We fished at nearby Archer Point, battling strong winds and keeping a close eye on the water’s edge as salt water crocodiles live along the whole coast and river banks here.


http://www.abc.net.au/news/stories/2008/09/30/2378215.htm

Fortunately we saw no crocs but we did see several sea turtles cruising around the bay. We caught some good fish including a large mangrove jack and silver trevally, and Lee Tuan hauled in what looked a lot like a monster garfish and which we later identified as a Long Tom.

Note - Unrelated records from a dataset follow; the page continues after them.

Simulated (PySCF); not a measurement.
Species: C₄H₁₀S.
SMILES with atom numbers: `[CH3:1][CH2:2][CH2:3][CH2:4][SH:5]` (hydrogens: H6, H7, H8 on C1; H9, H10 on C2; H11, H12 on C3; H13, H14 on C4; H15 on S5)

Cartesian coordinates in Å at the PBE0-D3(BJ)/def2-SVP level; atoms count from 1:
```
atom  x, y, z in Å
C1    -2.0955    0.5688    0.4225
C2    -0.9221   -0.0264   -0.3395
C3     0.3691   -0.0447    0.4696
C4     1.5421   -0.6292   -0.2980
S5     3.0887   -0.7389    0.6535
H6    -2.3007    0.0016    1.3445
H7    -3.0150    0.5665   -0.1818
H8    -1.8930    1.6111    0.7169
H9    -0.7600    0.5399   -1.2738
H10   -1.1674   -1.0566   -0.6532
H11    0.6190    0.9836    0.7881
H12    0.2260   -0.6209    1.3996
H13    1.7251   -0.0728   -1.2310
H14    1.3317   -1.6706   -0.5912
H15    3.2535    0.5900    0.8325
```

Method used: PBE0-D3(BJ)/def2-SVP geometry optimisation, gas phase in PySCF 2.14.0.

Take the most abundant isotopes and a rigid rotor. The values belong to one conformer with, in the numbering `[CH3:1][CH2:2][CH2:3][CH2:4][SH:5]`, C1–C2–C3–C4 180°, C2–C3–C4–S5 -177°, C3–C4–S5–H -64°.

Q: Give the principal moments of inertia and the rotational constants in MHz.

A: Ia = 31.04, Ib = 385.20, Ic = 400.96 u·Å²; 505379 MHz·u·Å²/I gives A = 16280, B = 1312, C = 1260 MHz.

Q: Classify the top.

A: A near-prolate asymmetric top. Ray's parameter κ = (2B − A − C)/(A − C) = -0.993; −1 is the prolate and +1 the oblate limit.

We stayed at a motel/backpackers joint, sharing the kitchen each night with an interesting group of people including young Japanese and German visitors who were working as pickers in a nearby banana plantation to save extra money before moving south to snorkel on the Great Barrier Reef and to hike in the Daintree Rainforest. Cooktown has a very pleasant laid-back atmosphere and the air was warm despite it now being mid-winter. No doubt, though, it can get very uncomfortable here in the height of summer. We looked longingly at a detailed map of Cape York Peninsula to the north and the many seemingly interesting places we had never heard of, and the great fishing spots that must exist along the 1,000 km of coastline between here and Cape York, the most northerly point in Australia. The Peninsula is 14 million hectares of savanna country and rainforest, with 21 big wild rivers that feed vast wetlands and mangroves. You could spend months here and barely scratch the surface.